Oli Davis reviews 2000AD Prog 1937…
Borag Thungg, Earthlets.
Michael Carroll’s Judge Dredd story ‘Blood Emerald’ has been progressing neatly – the Emerald Isle has been fleshed out and Fintan’s backstory explored – but, until now, there hasn’t been much at stake. Part 4 signifies the middle act, raising said stakes to personal levels. Fintan has sent off his ma (the only woman formidable enough to make Dredd remove his muddy boots) to a safe house and the conspiracy over his pa’s death now extends to Emerald Isle’s Justice Department. Colin MacNeil’s thick pencils lend an overly cartoony aspect to the strip, but Carroll’s storytelling is succint and absorbing enough to compensate. 7/10.
It took a while, but Gordon Rennie has now struck the perfect balance in his paranormal detective strip Absalom. The opening 1983 flashback, to the orphanage Absalom is investigating, is terrifically well drawn – in both tone and art. There’s a banality of evil to the overseers’ child experiments (“Be a love and fetch the lamb’s blood and the other stuff from the office. We’ll see if we can’t calm her down with a little ritual or two…”) and Tiernen Trevallion’s black and white art work is majestically precise, like a manga inflection of Charlie Adlard’s work on The Walking Dead. The character of Absalom himself remains an issue, his dialogue too convoluted with cockney turns-of-phrase, but the overall story – abuse at a children’s home in the 80s – is effectively timely. 7/10.
Like most of the continuing strips this week, Helium is now on Part 4, meaning middle act time. The tank-driving invaders from the last issue’s cliffhanger are demanding the town hand over Bloom, the chap who emerged from the poison mist two weeks ago. What’s interesting is Hodge’s reaction. She goes to do so immediately. There’s no wrestling with her conscience, no innocent until proven guilty; she simply reasons that all the people’s safety in her town, people she knows, is more important than a mysterious stranger she met a few days previously. It’s a refreshingly sensible departure from the more traditionally heroic response. Of course, Bloom has to go ruin everything by revealing he can cure the poison mist. Now the conventional dillema – to hand him over or not – is back in play. 6/10.
Outlier’s switching between perspectives continues. Part 1 was Carcer’s, Part 2 was Caul’s. Now we’re back with Carcer again, investivating a crash-landed Hurde spaceship. There’s something very Mass Effect about the whole strip that’s hard to define. It might be Karl Richardson’s character designs (the blocky males, the blue aliens), or the diverse planets they travel between (jungle, ice, water…). The associations bring a nostalgia to the strip that possibly elevates how good it actually is. So far, the strip feels like filler. 5/10.

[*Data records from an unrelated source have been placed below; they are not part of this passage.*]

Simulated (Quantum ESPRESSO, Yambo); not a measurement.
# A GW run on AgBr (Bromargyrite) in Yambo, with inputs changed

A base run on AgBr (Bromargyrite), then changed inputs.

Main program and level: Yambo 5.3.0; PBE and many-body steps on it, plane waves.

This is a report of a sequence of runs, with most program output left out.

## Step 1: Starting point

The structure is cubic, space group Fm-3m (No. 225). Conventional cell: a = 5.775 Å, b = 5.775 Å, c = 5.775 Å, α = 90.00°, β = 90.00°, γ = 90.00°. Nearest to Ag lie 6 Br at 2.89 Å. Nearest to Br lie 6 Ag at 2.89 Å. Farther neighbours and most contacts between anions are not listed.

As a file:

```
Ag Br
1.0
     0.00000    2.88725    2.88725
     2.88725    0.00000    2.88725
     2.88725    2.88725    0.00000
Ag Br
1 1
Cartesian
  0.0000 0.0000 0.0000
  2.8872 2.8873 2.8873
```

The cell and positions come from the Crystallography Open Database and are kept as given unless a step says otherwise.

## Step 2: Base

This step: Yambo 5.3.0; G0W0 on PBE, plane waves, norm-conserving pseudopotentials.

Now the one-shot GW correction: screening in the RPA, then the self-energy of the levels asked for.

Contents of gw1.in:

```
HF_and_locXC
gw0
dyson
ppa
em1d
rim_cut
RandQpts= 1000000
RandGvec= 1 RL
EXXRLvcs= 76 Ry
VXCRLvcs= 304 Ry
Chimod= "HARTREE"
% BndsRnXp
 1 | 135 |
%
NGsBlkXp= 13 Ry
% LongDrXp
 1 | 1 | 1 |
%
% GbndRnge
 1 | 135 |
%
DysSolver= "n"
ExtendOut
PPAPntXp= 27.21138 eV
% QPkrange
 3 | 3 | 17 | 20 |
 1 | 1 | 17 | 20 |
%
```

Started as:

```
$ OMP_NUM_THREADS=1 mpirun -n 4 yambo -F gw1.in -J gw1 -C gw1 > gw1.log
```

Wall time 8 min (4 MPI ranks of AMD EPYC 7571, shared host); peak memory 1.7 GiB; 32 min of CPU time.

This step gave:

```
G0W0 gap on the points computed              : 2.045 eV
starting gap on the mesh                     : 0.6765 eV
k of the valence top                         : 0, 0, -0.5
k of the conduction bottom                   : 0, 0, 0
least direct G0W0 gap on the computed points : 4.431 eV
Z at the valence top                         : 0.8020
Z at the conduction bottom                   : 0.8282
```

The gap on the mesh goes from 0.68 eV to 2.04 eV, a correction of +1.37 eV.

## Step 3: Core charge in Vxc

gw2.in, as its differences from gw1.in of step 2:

2000AD Prog 1937’s Scrotnig Story of the Week
Gordon Rennie pulls double duty this week, writing the returning Jaegir as well as the continuing Absalom. The latter took a while to strike the right tone. Jaegir, however, begins again as strong as ever.
I interviewed Rennie not too long ago about the strip’s first arc for its release in the US. There, he called Kapiten Inspector Jaegir the most developed character he’s ever created. It’s true. Imagine if the Nazis had won World War II. Then imagine, years later, that their government established a division to investigate war crimes. That’s Jaegir’s job, travelling from human rights atrocity to human rights atrocity, judging what (weak) moral parameters have been crossed. Now she finds herself in Tartarus, one of the most controversial communities forged in the Nordland war. Spectacular stuff. 8/10.